Reading As A Writer: A Rose for Emily
My initial reaction to reading
William Faulkner’s A Rose for Emily was sadness. At the beginning of the short
story I felt sorry for Emily for having such a somber, unfulfilling life. She
lost her father who drove away all the men that tried to get close to her and the
man who she was going to marry her “left her”. Her days went by without her
ever leaving the house. She grew old without friends or family, only with the
worker who brought her food from the market. We learn that not even he spoke to
her all those years. She was lonely.
What we find out after Emily is
dead that all of the years that everyone thought that Homer, her former fiancé
had left her, he had actually been killed and kept in a bedroom upstairs. She kept
his tie on the dresser, his clothes on the chair and his body in the bed, his
arms still in an open embrace. Faulkner made sure the reader knew that Homer was not a guy we liked. He planned on leaving Emily and so she killed him with Arsenic. When she bought the arsenic, the man who sold it to her insisted it was only used for rats ; Ironic that she used it on a man who was planning on leaving her. His decomposing body caused a stench that
disturbed the whole town; Townspeople actually sprinkled lime into her basement
to try and lessen the horrible smell, without realizing what was causing it and not realizing the irony that lime is used to cover the smell of decay.
On the surface this short story
seems to be about a psychotic old woman but in actuality it’s about the fear of
being alone and of being left, about aging and decaying and about the one
unstoppable phenomenon we all must fear on some level: time.

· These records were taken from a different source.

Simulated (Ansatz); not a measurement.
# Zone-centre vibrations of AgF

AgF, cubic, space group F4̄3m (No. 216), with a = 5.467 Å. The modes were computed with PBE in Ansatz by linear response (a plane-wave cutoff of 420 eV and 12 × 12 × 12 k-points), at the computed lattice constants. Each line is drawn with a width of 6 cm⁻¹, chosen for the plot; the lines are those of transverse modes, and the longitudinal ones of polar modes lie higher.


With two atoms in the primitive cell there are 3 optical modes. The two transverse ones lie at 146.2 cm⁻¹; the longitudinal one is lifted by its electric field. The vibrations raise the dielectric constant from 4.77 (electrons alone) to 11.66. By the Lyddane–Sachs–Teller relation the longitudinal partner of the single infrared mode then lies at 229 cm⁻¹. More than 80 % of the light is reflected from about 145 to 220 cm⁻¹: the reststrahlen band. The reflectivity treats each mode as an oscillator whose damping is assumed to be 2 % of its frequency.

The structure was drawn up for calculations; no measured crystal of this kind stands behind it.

We see that Miss Emily starts off
at the beginning of the story as a young, good looking woman. As the story
progresses we see that he hair becomes more gray and plump. Not before long we
see Miss Emily with sunken in eyes and loose wrinkled skin. Finally, we see her
grey hair and small skull that makes her seem obese lying dead on the mildew
stained pillow in her house.
The years that go by are marked by
the amount of times that she refuses to pay her taxes to the townspeople; it
comes up again and again as the story goes on. As the townspeople visit her, the
stopwatch ticks on deep within her clothes where nobody can see it. Much like
the way Homer continues to decay as time goes by in the bedroom upstairs. The
house is described to be worn down and smelly while it used to be presentable
and nice. It’s the only thing that was left to Emily when her father passed
away.
We also see that Emily is compared
to her house in many ways. Just like the house, Emily has let herself go and
now looks like a much less presentable, older, grayer, fatter woman. The house
is described as being “Stubborn and unrelenting”. We see Emily fit this description quite well
many times, for example when they townspeople try to collect taxes from her and
also when she buys the arsenic from the drugstore. She is also very stubborn
about not letting them put the new mailbox up on her house. As the house
decays, we also see Emily’s emotional and physical well being decay.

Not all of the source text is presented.